As the Christmas holiday came to a close and the business week started picking up steam, Bitcoin’s price saw a reversal back towards former highs, short after suffering one of the most notable price crashes this year. Currently, the price is back over the $16,000 range – a vast improvement over weekend prices – while the market is being heavily pressed by buyers.
Naturally, there has been plenty of speculation as to what caused the price plunge. The most logical theory was that short-term speculators were pulling from the market due to a wide-spread case of FUD (fear, uncertainty, and doubt). What started most probably as an initial selling wave by early traders looking to cash in has led to a larger sell-off as other short-term investors made emotional decisions to sell off before the “bubble” bursts.
According to the BBC, due to the high weekend volumes three Bitcoin exchanges experienced problems and had to stop trading completely. Coinbase – being one of the most densely populated trading markets – had to stop its services twice, while other two exchanges in the US, CBOE and CME, also stopped their Bitcoin futures trading temporarily.
Bulls Lead the Way
Just like we discussed last Wednesday, the bearish sentiment and high market volume forced the price to go through a strong correction, which started forming on Thursday and escalated the following day. The lowest price point was touched on Friday afternoon, when Bitcoin dropped to $11,833.00, while the peak of $16,911.20 was hit this early morning.

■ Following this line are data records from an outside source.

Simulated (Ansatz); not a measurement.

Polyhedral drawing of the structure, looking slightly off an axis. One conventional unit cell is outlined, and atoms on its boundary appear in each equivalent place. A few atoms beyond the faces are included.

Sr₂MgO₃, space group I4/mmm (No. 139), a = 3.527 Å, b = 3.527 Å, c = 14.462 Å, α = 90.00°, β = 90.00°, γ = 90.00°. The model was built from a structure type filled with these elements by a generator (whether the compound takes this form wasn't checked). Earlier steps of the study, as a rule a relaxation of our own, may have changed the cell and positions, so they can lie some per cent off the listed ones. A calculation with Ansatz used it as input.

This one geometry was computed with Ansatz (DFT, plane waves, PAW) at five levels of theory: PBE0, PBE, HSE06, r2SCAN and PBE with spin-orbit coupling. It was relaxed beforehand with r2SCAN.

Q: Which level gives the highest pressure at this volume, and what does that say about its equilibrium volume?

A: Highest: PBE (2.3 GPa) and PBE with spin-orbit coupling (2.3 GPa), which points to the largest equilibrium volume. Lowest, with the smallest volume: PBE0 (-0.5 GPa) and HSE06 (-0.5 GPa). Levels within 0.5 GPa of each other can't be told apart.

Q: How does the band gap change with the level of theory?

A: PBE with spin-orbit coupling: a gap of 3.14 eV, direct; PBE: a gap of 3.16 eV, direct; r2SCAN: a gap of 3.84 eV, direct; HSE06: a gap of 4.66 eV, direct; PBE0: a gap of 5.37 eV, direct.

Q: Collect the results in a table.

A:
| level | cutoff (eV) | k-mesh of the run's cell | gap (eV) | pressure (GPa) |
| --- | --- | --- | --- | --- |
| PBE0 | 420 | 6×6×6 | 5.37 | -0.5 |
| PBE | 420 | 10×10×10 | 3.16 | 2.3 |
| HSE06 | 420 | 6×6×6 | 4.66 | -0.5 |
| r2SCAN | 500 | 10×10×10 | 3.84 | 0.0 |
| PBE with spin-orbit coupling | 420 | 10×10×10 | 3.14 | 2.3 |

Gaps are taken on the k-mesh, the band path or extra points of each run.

The high trading volume we noted during our last update continued through the price drop but has since subsided back to normal levels. The trading volume is now sitting at $12.6 billion and slowly rising, while the market cap is at $279 billion.
Our technical analysis shows that the market is in a major buying mood, with all 12 moving averages and 8 out of 12 oscillators sending a buying signal. The SMA 100 is still over the SMA 200, indicating there’s less resistance to the upside. A similar conclusion can be reached from the short-term signals, and even though RSI and Williams are both showing a bullish reversal pattern, the overall trend seems to be in favor of further price growths.
Bitcoin Jobs on a Rise Too
This week also put the spotlight on the formation of another interesting trend – a rise in Bitcoin-related jobs. According to Fortune, with the rise of Bitcoin’s price in 2017, job post on Linkedin with Bitcoin in the headline also grew by an incredible 5,753% ending mid-November, with a total number of job posts posted during the 11-month period growing to 4,917. Unbelievably, the increase in Bitcoin-related jobs even surpassed Bitcoin’s price increase of 3,151% during the said period.
Another job posting aggregator, ZipRecruiter.com, saw a direct correlation between the growth of Bitcoin’s price and the number of cryptocurrency jobs. What’s interesting to note in their statistics is that the number of job posts took a plunge in July 2017 at the same time when Bitcoin saw a price correction after calls of a “bubble” started spreading online. The same stats show the number of job posts growing as Bitcoin’s price continued to move upwards.
However, Fortune agrees that just because the number of cryptocurrency jobs is growing it doesn’t necessarily mean they are all related to Bitcoin. Namely, a large number of these posts sought people with experience in blockchain and cryptocurrencies in general and not just Bitcoin. Nevertheless, the trends are indicative of the future that might be lying in this sector.